Philly Phlyer - First ECCC Race 2019

By Victor Nicolet - with editing by Boris Dyakov and Janssen Woo - March 15-16, 2019

The first race of the 2019 ECCC series took place in Philadelphia (the long-running “Philly Phlyer”), a solid 8 hour drive from Toronto. A team of three UTRR racers - Boris, Janssen and Victor - set off in the morning to arrive at the host around 8pm. We decided to forego the TTT since we were only three and not eager to wake up early enough to make the 8 AM rollout for that race. Our sleep-in plan ended up failing as we were asked to help marshall the time trial course anyways - a small sacrifice we were willing to make for being able to stay with hosts for the weekend!

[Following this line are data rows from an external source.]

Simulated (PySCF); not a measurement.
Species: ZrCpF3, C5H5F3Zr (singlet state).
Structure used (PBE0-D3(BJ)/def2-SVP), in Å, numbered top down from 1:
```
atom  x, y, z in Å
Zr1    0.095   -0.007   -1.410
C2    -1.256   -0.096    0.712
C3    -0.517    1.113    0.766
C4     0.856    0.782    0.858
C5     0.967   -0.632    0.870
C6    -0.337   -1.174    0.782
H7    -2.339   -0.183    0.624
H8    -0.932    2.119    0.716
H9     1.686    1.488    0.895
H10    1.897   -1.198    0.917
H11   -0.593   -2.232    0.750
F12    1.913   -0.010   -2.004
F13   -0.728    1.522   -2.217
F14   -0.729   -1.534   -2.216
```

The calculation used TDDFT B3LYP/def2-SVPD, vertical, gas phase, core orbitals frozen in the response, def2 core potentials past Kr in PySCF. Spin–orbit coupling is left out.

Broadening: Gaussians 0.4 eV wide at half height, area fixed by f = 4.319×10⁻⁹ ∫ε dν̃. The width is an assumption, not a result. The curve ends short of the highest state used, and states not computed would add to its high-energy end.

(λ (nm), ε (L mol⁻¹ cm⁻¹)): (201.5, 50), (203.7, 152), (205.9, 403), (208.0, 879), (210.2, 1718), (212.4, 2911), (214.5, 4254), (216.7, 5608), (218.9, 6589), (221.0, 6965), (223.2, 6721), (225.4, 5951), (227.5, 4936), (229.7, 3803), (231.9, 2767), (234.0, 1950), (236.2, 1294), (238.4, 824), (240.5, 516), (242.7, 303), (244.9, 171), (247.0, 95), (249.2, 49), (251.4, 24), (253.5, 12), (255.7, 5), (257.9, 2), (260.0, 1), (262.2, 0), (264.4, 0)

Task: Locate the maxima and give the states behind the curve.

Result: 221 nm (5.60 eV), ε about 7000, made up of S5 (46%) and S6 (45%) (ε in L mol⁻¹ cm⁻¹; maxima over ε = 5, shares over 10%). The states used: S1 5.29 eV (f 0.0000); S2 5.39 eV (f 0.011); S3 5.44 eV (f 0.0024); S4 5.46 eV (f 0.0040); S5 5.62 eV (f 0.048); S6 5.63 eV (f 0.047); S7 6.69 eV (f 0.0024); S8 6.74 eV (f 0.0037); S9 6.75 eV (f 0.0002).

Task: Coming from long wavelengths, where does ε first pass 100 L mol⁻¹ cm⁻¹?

The first day of the Philly Phlyer consisted of the aforementioned team time trial and a circuit race, The Schuylkill Scramble, which had us racing a 10 km loop on the shore of the Schuylkill river. Starting in front of the Please Touch Museum on E Memorial Hall Drive, the route took a left turn into a fast descent towards the river on Lansdowne drive. After a long flat section and a u-turn after Strawberry Mansion Bridge, we had to tackle the first hill up Greenland drive before a few sweeping turns led us back down to the river. We would then return along the initial flat section before a second punchy climb on Black Road. A strong crosswind along the flat on the day of the race suggested that a breakaway would be unlikely.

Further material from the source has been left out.